From: "Verma, Vishal L" <vishal.l.verma@intel.com>
To: "david@redhat.com" <david@redhat.com>,
"akpm@linux-foundation.org" <akpm@linux-foundation.org>,
"rafael@kernel.org" <rafael@kernel.org>,
"osalvador@suse.de" <osalvador@suse.de>,
"aneesh.kumar@linux.ibm.com" <aneesh.kumar@linux.ibm.com>,
"Williams, Dan J" <dan.j.williams@intel.com>,
"lenb@kernel.org" <lenb@kernel.org>,
"Jiang, Dave" <dave.jiang@intel.com>
Cc: "Huang, Ying" <ying.huang@intel.com>,
"linux-mm@kvack.org" <linux-mm@kvack.org>,
"linux-cxl@vger.kernel.org" <linux-cxl@vger.kernel.org>,
"nvdimm@lists.linux.dev" <nvdimm@lists.linux.dev>,
"linux-kernel@vger.kernel.org" <linux-kernel@vger.kernel.org>,
"linux-acpi@vger.kernel.org" <linux-acpi@vger.kernel.org>,
"dave.hansen@linux.intel.com" <dave.hansen@linux.intel.com>
Subject: Re: [PATCH 3/3] dax/kmem: Always enroll hotplugged memory for memmap_on_memory
Date: Thu, 13 Jul 2023 06:45:20 +0000 [thread overview]
Message-ID: <5a8e9b1b6c8d6d9e5405ca35abb9be3ed09761c3.camel@intel.com> (raw)

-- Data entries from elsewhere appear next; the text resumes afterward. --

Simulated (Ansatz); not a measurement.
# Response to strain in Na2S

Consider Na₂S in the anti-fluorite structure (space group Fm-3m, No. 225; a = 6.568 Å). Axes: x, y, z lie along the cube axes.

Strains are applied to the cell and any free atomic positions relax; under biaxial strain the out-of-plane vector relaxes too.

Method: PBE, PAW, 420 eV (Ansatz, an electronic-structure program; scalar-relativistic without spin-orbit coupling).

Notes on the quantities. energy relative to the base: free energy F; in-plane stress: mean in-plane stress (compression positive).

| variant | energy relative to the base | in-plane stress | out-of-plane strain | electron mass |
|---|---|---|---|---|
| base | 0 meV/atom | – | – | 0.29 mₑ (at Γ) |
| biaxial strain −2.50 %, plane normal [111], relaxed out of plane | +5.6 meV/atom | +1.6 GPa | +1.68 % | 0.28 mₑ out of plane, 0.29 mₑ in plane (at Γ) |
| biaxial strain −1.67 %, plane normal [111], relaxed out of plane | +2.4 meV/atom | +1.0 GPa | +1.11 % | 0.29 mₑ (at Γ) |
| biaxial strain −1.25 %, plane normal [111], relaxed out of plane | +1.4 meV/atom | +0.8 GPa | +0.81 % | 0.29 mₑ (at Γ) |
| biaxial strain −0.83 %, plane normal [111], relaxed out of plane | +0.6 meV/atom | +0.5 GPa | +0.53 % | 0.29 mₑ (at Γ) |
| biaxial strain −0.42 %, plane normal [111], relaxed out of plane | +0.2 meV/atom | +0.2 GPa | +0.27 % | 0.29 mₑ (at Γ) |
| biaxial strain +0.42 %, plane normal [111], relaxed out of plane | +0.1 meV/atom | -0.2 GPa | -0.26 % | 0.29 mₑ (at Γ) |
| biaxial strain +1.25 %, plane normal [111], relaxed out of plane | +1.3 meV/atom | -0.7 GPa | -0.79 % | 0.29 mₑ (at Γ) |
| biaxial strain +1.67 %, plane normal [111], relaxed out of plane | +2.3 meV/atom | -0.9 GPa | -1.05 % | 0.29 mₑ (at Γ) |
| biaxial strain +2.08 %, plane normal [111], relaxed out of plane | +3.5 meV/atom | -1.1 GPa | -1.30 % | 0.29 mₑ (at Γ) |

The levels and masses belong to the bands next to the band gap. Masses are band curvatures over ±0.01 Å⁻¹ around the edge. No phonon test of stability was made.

In-Reply-To: <1df12885-9ae4-6aef-1a31-91ecd5a18d24@redhat.com>
On Tue, 2023-07-11 at 17:21 +0200, David Hildenbrand wrote:
> On 11.07.23 16:30, Aneesh Kumar K.V wrote:
> > David Hildenbrand <david@redhat.com> writes:
> > >
> > > Maybe the better alternative is teach
> > > add_memory_resource()/try_remove_memory() to do that internally.
> > >
> > > In the add_memory_resource() case, it might be a loop around that
> > > memmap_on_memory + arch_add_memory code path (well, and the error path
> > > also needs adjustment):
> > >
> > > /*
> > > * Self hosted memmap array
> > > */
> > > if (mhp_flags & MHP_MEMMAP_ON_MEMORY) {
> > > if (!mhp_supports_memmap_on_memory(size)) {
> > > ret = -EINVAL;
> > > goto error;
> > > }
> > > mhp_altmap.free = PHYS_PFN(size);
> > > mhp_altmap.base_pfn = PHYS_PFN(start);
> > > params.altmap = &mhp_altmap;
> > > }
> > >
> > > /* call arch's memory hotadd */
> > > ret = arch_add_memory(nid, start, size, ¶ms);
> > > if (ret < 0)
> > > goto error;
> > >
> > >
> > > Note that we want to handle that on a per memory-block basis, because we
> > > don't want the vmemmap of memory block #2 to end up on memory block #1.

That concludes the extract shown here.